Getting Organized? Why You Should Think Before Going Digital
I’m a planner person. I like buying sticky notes and filling out my To-Do list on a Sunday evening. However, I have never met someone who plans the same way as I do. I am constantly told that I should “modernize” and move toward digital calendars. Recently, I took two months to experiment with digital calendars. Here’s my experience.
To help me “go digital”, I chose to use Google Calendar for both mobile and desktop. Throughout my experiment I continued to use my paper planner and regular To-Do lists. To begin, I went through my regular calendar for the remainder of the school year and added events as well as the GoogleCal invites I’d been ignoring. By this point, my new digital calendar was beginning to take shape. For the final touches, I color coordinated multiple calendars for work, school, and personal events.
Pros of Online Calendars
Utilizing an online calendar opened lots of new opportunities. My favorite thing was having the multicolored grid layout of my calendar to help me visualize how busy I really was. When writing things down in a paper planner it is easy to see three or four lines and think it’s nothing but seeing three hour blocks of time cut out of a day – it makes a large difference! Additionally, the blocks allow for a quick and easy way to see potential overlaps in events.
The other big takeaway for me was that others were able to change the invites they sent me and update as needed. This was way easier than me having to remember to change the entry in my day planner after each email. In addition to this, I enjoyed being able to create events and send them out to people with notifications attached to remind them later.
Cons of Online Calendars
While updating to a digital platform had many upsides, there were still some things I was unable to get used to. First were all the steps of having to fill out a form for each event. When I use my paper planner I can write down whatever information I want then move on to the next thing. With Google, however, I found myself writing less and clicking through. This I found very annoying especially considering that my classes run in 50 minute intervals and Google’s default event time is 60 minutes.
Secondly, when using an online schedule, I felt like I didn’t retain as much of what I added than when I wrote it down. Not remembering what I needed counteracted the pro of being readily available the moment my phone or laptop died. This made me feel unorganized and overall less prepared for the week.

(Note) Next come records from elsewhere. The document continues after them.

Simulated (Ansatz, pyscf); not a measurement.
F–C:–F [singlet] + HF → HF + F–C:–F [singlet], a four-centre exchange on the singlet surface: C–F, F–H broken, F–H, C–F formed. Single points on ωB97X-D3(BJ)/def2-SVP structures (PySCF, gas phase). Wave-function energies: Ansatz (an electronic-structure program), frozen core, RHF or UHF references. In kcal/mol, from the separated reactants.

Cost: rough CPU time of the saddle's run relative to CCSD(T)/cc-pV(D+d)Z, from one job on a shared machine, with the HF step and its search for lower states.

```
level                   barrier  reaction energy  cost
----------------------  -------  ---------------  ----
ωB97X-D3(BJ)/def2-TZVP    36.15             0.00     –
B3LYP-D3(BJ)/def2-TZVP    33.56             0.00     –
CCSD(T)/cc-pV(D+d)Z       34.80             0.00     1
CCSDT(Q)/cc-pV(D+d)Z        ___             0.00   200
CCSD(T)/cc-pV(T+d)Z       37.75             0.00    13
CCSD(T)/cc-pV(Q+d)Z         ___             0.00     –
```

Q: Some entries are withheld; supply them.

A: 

After sixty days of using both online and physical calendars, I decided that I don’t have to rely on one or the other exclusively. The handiness of having notifications on my phone or desktop from a digital calendar helped me spend less time stressing over forgetting an event or meeting. I found a middle ground of both platforms allows me to see what I need to do at a glance while still having the option to write it down my way. If you aren’t using an online calendar now, I would strongly recommend one! Just remember that adding a physical calendar can not only help you stay on top of things but also give you a little more time away from your screen.